Originally published at Ekunyi's Embers. You can comment here or there.
I am nineteen and just returned home for my first summer after starting college, an internal mess of new realizations about love, knowledge, and independence that I experienced over the past eight months. I have a few weeks before the summer job at the theatre starts up, and my mind is free to wander through these new ideas, many of which prove intensely uncomfortable. On the first day available to me without a thunderstorm, I wait until both parents have left for their respective jobs, and begin the half hour walk out of our suburban neighborhood to the local park. My feet take me deep into Quiet Waters Park, originally to my little pagoda on the South River which was so well known to me, but then, before I arrive, off the trail. I am uncertain if this is “permitted” by park regulations, but something of that newfound craving for independence granted me in the past year compels me to push aside old fears and before long I’ve lost myself amidst the trees and the cries of insects and the occasional rustle of an eastern grey squirrel or chipmunk who saw me before I them, and ran off.
After walking for an indeterminate amount of time, I find myself tiring, and settle on a fallen log, perching on the rough oaken bark and just watching the world move around me. As the sun continues its march across the sky and begins its descent, boldly plumed male cardinals keep their distance while boldly spirited robins come far closer to eye the stranger in their midst. I mimick the cries of birds singing out above me as evening creeps ever nearer, laughing quietly to myself in sheer joy as we engage in a peculiar sort of call and response. I’ve no idea if they are reacting to this giddy human soprano’s efforts to join in the avian choir, or just continuing in their own standard repetition of melody, but it is absolutely joyous.

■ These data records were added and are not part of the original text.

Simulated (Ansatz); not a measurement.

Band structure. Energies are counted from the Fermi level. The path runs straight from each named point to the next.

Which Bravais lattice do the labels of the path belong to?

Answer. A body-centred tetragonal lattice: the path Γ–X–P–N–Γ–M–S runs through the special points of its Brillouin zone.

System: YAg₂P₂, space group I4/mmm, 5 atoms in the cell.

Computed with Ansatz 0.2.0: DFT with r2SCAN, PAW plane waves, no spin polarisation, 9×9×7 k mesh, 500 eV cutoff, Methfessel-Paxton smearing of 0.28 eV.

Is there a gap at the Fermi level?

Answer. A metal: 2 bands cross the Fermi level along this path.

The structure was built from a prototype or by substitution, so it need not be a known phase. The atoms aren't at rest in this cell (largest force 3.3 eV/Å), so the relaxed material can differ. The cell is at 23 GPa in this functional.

Behind me and the log, a sudden crack. I turn, ever so slowly, to see two massive white tailed does looking at me, maybe ten feet away. I blink, they blink, and then they turn and bolt. I don’t know what compels me to follow them, in the grand scheme of things it is not particularly intelligent, given how much larger they were than I, and how much damage a deer can do when frightened. But fortunately they just speed ahead, tawny pelts turned golden in the remaining light of dusk, leading me on for a few seconds that feel like forever before disappearing from my view into a field of thick marsh reeds as high as my shoulders.